The Story of Hawaii’s Lost Luggage

Brittany Thornton is an experienced interisland flyer. For five years, the licensed nurse lived on Kauai and would visit Oahu nearly every month to see friends, shop or work. Thornton would always check a large rolling suitcase, often half-empty, ready to fill with purchases. Checking and claiming her bag was never a hassle, until one afternoon flight from Lihue to Honolulu in 2010 on the now shuttered Go! airline. When Thornton went to baggage claim to collect her bag, it wasn’t there. “I didn’t freak out right away,” she says. “I waited about an hour and a half for the next flight to come in, thinking my bag would be on that flight. But it wasn’t, so then I went to the baggage claim kiosk.”
Thornton was told to stick around for the rest of the day’s Go! flights in case the bag ended up on any other flight. She waited until the last flight arrived at 11:30 p.m., before finally being told to fill out a baggage claim report. She called the airport several times daily during her four-day Oahu trip and, in the meantime, bought toiletries and clothes that were in her checked bag. Thornton, who has lupus, wasn’t able to replace the prescriptions from her lost luggage until she got home.
“The (Go! officials) tried to be polite,” she says, “but they also seemed like they didn’t want to keep dealing with it.” She never got her bag. Two months later, Thornton got a letter from Go! with a $35 credit toward a future flight. “I flew them once more, but because of work, not because I had a choice.”
Why Bags Are Lost
When checked bags don’t make it to their final destinations, it is usually for one of two reasons, says Louis Saint-Cyr, VP of customer service at Hawaiian Airlines. The main reason is you are flying with multiple carriers or making multiple connections on the same journey. That makes it more likely a bag gets loaded onto the wrong plane, he says.
It can also increase the chance that a bag gets incorrectly ticketed. Thornton had this happen to her when she was moving from the Garden Isle to Oahu on Hawaiian Airlines: Only two of her three checked bags arrived with her. She filled out paperwork and got a call that day; her bag had been found in Germany. “I checked in at the same time as a (visiting) German family and they ticketed our bags wrong. (My bag) ended up in Germany and their bags went to Oahu.” Six days later, Thornton had her suitcase, everything intact.

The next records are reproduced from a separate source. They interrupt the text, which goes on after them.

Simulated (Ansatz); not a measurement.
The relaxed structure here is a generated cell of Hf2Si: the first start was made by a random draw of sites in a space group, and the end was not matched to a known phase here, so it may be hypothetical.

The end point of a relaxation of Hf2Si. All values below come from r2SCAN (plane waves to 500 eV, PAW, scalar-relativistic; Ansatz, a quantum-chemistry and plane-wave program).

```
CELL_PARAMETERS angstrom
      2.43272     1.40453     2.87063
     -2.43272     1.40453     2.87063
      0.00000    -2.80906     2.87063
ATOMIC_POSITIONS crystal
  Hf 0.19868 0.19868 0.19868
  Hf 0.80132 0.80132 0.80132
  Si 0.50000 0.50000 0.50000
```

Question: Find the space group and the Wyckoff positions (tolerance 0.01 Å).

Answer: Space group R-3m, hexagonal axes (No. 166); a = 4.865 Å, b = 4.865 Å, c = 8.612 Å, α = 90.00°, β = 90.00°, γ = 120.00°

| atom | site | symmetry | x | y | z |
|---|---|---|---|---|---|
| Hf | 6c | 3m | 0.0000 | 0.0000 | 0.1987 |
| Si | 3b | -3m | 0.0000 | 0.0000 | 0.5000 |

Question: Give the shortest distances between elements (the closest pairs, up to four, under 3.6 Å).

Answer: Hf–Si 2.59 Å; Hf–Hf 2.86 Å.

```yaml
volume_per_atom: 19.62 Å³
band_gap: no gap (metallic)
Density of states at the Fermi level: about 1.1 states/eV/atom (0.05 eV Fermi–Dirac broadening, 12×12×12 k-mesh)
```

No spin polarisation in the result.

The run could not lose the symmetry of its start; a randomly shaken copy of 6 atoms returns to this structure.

The second-biggest cause for lost luggage, says Saint-Cyr, is a suitcase missing all identification. “We recommend people put identification inside the bag as well as outside. (Outside) bag tags can rip off.” He adds that it’s not uncommon for a Hawaiian Airlines employee, armed with a claims report, to find a customer’s suitcase in an unidentified suitcase huddle elsewhere in the airport. “Often you’ll see bags sitting in another airline’s bag area,” he says. “They’re just sitting there, because (that airline) is also trying to figure out who it belongs to. It’s a big guessing game at that point.”
Derek Inoshita, spokesman for the state Department of Transportation, which oversees Hawaii’s seven commercial airports, says a third, smaller cause for lost luggage is that people simply forget to claim their bags. If there’s no ID on or in the bag, airport officials have no way of finding the forgetful owner.
Tracking Lost Luggage
Once you realize your suitcase isn’t going to drop onto the baggage carousel, fill out a lost baggage report detailing what’s inside the bag. Airline companies use their network tracking systems to locate where the bag might have ended up. They also frequently work with airport officials to locate the lost luggage, says Inoshita.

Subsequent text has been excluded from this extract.